Our culture is confusing and misleading. What does it really mean to be human? Some people care more about their online avatars in Second Life than they do about their own flesh and blood existence. Others lead a life of such monotonous repetition that it's difficult to determine where the factory machinery ends and the human being begins. I eat food I neither grew nor caught. Much of my time is spent staring at a metal rectangle filled with tiny lights, and pushing buttons to make the lights change. Very few things we do bares any resemblance to the lives led by our ancestors. I envy cavemen — their sense of purpose was much more clear (though I doubt cavemen worried about things like their "purpose").
We are increasingly disconnected from the animal component our existence, the part that spent hundreds of millions of years evolving to do some pretty simple things: gather food, rear children, run from predators, run after prey. In short: survive. I suppose it's a good thing that modern society renders these primitive instincts and impulses nearly useless. Law and order, science and technology, art and culture — these things serve me well. I'm glad I don't have to fight off saber-toothed tigers, or don armor and try to kill the men in the neighboring village with spears — but my brain is still capable of producing some very high-grade endorphins designed to help me survive such situations, and it would be a shame and a loss to miss out on them.
Every race provides a delightful, unique melange of emotions, often in rapid sequence: fear, excitement, disappointment, hope, euphoria, relief, more fear, more excitement, and on and on. Fight and flight are somehow mixed into one, where either reaction yields the same response: PEDAL FASTER. Lap after lap, my nerves are checked and rechecked. My rear tire skids for a moment. I clip a pedal. I bump someone's hip with my handlebars. Two guys in front of me cross wheels. The key is to just keep racing.
Successful racers neither dwell on the past, nor project into the future. A racer who spends too much time replaying the crash he just saw, or daydreaming about the myriad of ways he could crash, probably isn't going as fast as the racer who's simply focused on the apex, and then the exit, of the upcoming corner. It's almost meditative; other thoughts come and go, but a racer must constantly return his focus to the moment. Failure to do so often results in missing the move, losing your position, or worse. I'm getting brakechecked and have to swerve to avoid a rear wheel. I'm accelerating around a racer who's imploding on the hill. I hear carnage up ahead, and bystanders start yelling "rider down." I'm getting chopped into a corner by some asshole. I'm chopping said asshole right back. I'm witnessing another crash, this time directly in front of me (nice work getting around that one Lang!).
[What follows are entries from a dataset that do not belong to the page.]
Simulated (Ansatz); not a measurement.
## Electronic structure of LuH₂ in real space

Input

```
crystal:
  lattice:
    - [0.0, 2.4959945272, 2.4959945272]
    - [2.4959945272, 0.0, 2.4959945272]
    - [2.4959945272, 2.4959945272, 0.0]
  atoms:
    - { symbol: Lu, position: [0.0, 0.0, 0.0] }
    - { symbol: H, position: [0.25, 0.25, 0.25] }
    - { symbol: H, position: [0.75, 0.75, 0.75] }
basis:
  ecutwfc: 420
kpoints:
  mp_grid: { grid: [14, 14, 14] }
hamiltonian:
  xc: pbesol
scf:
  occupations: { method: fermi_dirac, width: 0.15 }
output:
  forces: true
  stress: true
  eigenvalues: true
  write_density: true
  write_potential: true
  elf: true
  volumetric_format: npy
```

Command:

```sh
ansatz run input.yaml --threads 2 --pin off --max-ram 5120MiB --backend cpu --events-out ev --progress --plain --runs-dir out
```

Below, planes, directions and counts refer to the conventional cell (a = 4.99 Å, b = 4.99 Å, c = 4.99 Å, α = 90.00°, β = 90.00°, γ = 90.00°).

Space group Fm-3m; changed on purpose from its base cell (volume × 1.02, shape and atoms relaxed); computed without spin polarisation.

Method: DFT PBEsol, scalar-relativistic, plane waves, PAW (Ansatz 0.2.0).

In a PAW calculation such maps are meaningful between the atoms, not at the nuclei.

What speed! What a thrill! And what insane trust we place in the grip of our tires! I'm bumping elbows with a surly pro who yells at me, despite the fact that he took a bad line through the corner. I'm hitting a nasty pothole and feeling the shape of my rim deform. I'm going to the pit to get a neutral wheel. I'm focusing on what I can do while waiting for the pack to come around again (breath, take a sip of my bottle, shift into a better gear, keep breathing, clip in with both feet, here comes the moto, here comes the breakaway, here comes the field, here I go). I'm merging back into the field. I'm swerving around yet another crash! Shit! Now I'm chasing, badly gapped off. Shit! I'm starting to slow down, and my chase-mates are ready to call it quits. I'm resigning myself to getting pulled. I'm out of the race. I'm pissed as hell because I want to be back out there, and I'm not ready to be done racing, and I hate watching the end of the race from the sidelines. But I'm very very glad I race bicycles. I don't need to put my fingers on my neck; I can feel my heart beating right through my chest.
When I'm racing I know I'm mortal, and I know I'm alive. It keeps me in touch with the fact that despite our crazy, confusing culture, I'm still just an animal fighting for survival, hoping that my legs, my lungs, and my instincts can give me that advantage — just that shred of an advantage I need to outrun, outlast, or outthink the rest of the herd. That's why I bike race. Because it's how I experience my animalness.
7 comments:
Just an animal fighting for survival on a $7,000 machine that is... That's a sign of the times for sure.
They're strange times indeed Martin -- but would you rather be fighting for your actual survival? Personally I'm pretty content with cycling as a surrogate.
For position in a race - yes. For actual survival - no. Point taken. :)
whoa that shit was crazy to read on the pain drugs. but not as crazy as that pink elephant over there!
nice, couldn't agree more
dude couldn't agree more with all this, although you probably know this
Your a damn good writer, Sam. Thanks for the intensity. You animal.